Efforts to Prevent Illegal, Unreported and Unregulated Fishing
November 07
08:13 2017

The Sea-Fisheries Protection Authority (SFPA), the independent state agency responsible for the regulation of the sea-fisheries and the seafood production sectors, co-hosted a workshop with the European Fisheries Control Agency (EFCA) in Dublin recently as part of EFCA’s efforts to prevent illegal, unreported and unregulated (IUU) fishing. The workshop, which was attended by fisheries inspectors from several member states, focused on developing technical inspection and detection capacity across the EU. Global losses from IUU fishing are estimated to be between $10 billion and $24 billion per year – equivalent to nearly 20% of the value of legitimate and reported catches.

Dr Susan Steele, Chair of the Sea-Fisheries Protection Authority said: “IUU fishing is one of the greatest threats facing the fishing industry. It jeopardises the development of sustainable fisheries across the world and has serious consequences for food security. Unless it is stopped it has the potential to cause significant damage to the many coastal communities who rely on it for their livelihoods including in Ireland where the fishing industry supports over 11,000 jobs. As regulators, we are committed to the robust enforcement of the controls available to us to help detect and deter IUU fishing within Ireland’s EEZ and we are collaborating closely with EFCA to help improve detection capacity generally in member states.”

She added: “However, everyone in the supply chain has a role to play including importers who can ensure the goods they import have been legally caught.  It may be difficult to distinguish between a legally and illegally obtained fish, however robust inspection processes and accurate paperwork will tell the tale.”

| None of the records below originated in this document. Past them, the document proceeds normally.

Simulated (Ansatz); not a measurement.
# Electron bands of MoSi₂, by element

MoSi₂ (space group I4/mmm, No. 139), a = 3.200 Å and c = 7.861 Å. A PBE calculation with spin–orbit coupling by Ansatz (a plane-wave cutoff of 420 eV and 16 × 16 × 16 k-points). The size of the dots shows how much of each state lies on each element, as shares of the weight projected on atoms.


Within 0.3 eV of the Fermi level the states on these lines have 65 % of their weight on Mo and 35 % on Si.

Improved supply-chain traceability has been identified as being a key deterrent in helping to eliminate IUU fishing as it can help prevent illegal fish from entering the market. As part of the two-day workshop, the delegates visited Dublin Port where they learned about Ireland’s border control inspections for food imports including the procedures and processes followed in verifying the mandatory information on the documentation that must accompany all imports. The EU is the world’s largest import market for fish products, accounting for almost a quarter (24%) of total world trades in value.